Adding new ARC job runner #16653

maikenp · 2023-09-06T16:25:40Z

This feature is a prototype created in the context of ESG.

A new job runner - for submitting jobs to a remote ARC middleware endpoint. Behind the ARC endpoint is a regular batch system (slurm, htcondor etc). ARC endpoints are typically in front of designated grid infrastructures or HPC systems shared by other users.

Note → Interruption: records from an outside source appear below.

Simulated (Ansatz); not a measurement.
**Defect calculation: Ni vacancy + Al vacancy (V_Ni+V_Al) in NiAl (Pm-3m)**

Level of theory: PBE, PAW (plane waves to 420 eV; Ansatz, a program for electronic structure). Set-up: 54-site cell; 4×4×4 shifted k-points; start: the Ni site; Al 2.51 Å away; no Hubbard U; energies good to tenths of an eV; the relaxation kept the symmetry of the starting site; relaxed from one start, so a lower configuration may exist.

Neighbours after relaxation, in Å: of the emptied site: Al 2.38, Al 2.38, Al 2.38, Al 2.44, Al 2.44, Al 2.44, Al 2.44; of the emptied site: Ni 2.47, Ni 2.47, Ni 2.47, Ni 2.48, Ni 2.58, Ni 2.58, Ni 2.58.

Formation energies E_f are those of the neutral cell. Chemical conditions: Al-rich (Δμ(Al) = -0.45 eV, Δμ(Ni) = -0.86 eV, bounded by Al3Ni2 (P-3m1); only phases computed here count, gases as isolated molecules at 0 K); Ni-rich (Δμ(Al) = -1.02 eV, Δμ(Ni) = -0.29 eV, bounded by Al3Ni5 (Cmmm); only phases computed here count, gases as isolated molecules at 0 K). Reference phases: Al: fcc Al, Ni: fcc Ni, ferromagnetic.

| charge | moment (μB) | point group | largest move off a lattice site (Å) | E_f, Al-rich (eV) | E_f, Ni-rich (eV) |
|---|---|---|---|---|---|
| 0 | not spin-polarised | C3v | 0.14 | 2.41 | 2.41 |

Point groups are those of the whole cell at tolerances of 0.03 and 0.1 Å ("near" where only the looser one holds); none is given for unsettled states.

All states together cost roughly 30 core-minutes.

The use-case is a user that has access and compute-time to one or several HPC systems that are served by ARC. Instead of using the traditional command-line approach to send the jobs, Galaxy can be used. The authentication is handled by ARC, and the uploading of remote input datasets is also handled by ARC. The user would use the regular way of authenticating himself with ARC via tokens issued by one of the endpoints supported OIDC token providers. For this to be convenient the user should log into Galaxy using this supported OIDC token provider. Currently a WLCG IAM backend is in PR to social_core (python-social-auth/social-core#820) which is one of the supported IdPs. The Galaxy server must be configured to use this oidc as a login-option by configuring the oidc_backends_config.yml. See details here: #16617

Currently, the user must himself configure his user preferences with a single ARC endpoint to use. There is a feature request to ask for the possibility for the user to add as many endpoints are wanted: #16596
The form allowing users to add an ARC endpoint is currently merged into the usegalaxy-eu infrastructure-playbook: usegalaxy-eu/infrastructure-playbook#879 . If you want to try this out, just have a look at this and apply the small additions to the relevant files.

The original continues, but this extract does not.